The Oregon man accused of helping the founder of a yoga company pose as an FBI agent to cuff, assault and threaten employees at a Boulder web-design firm has taken a plea deal, leaving his co-defendant to stand trial by himself.
John Anthony Sweeney, 34, and Daniel Shea were originally charged with first-degree burglary, attempted aggravated robbery, extortion, impersonating an officer, kidnapping, second-degree assault, third-degree assault and felony menacing.
Both were set for a joint trial Feb. 11, but Sweeney has now pleaded guilty to one count of second-degree kidnapping, a Class 3 felony, in exchange for prosecutors dropping the other counts.
He is scheduled for sentencing Feb. 22, and remains in custody on $100,000 bond. Class 3 felonies have a presumptive sentencing range of four to 12 years in prison.
In the meantime, Shea, 46, has switched defense attorneys and will now be the sole defendant in a one-week trial now scheduled for April 15. He also remains in custody at the Boulder County Jail on $1 million bond.
Prosecutors did not say if Sweeney testifying in Shea’s trial was one of the stipulations of the plea agreement.
“Our office is working very closely with the victims and they agree with this guilty plea for Mr. Sweeney,” said Shannon Carbone, a spokeswoman with the Boulder County District Attorney’s Office.
According to an arrest affidavit, two workers at the Goozmo web-design firm in Boulder were in their office at 1645 Canyon Blvd. on Feb. 9, 2018, when they took a meeting with Sweeney, who at the time only identified himself as “Davy.”
The two men told police that Shea then entered the building dressed in an “FBI uniform” — described as a raid vest with tactical gear, including a Taser, a knife and a gun in a holster — and along with Sweeney handcuffed the two men.
Daniel Shea (Boulder County Sheriff’s Office / Courtesy photo)
The two Goozmo employees said Shea had contracted them for a project involving his company, Yogible, which described itself as a yoga travel and teaching company.
According to the affidavit, Shea said the $30,000 he spent on the project had “ruined his life,” and demanded Goozmo repay him. The two employees told police Shea used a stun gun on them and threatened them with both a handgun and a knife — and said he’d hired people to kill their families.
Shea demanded $50,000 from the men — $30,000 to reimburse him for the project and $20,000 to pay for the hitmen he claimed he’d hired, though police do not believe any hitmen were actually hired.

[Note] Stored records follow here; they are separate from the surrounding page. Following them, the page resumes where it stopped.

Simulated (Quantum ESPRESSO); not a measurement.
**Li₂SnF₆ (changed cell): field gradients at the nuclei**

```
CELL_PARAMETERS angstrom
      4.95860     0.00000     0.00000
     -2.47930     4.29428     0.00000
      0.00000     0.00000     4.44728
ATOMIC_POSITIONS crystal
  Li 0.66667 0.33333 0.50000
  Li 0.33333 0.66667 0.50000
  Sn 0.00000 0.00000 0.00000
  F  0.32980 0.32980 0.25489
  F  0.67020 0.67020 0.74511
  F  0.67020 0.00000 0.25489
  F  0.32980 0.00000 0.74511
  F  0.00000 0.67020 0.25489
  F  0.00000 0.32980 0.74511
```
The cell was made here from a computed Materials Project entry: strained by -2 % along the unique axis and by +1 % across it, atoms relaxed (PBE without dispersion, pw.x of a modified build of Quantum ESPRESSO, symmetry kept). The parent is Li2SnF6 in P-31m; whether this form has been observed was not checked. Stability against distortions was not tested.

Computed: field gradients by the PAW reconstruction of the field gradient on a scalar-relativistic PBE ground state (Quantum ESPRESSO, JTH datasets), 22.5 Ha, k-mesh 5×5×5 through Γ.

Shea — who is from Oregon — was arrested in Lyons two days after the incident. Sweeney was arrested in Oregon in April 2018 and extradited back to Colorado.
Police said Shea befriended Sweeney at a mixed martial arts gym in Oregon and recruited him to assist with the attack. Sweeney told police he thought he was getting paid to help pull off a “sick joke on Shea’s friends.”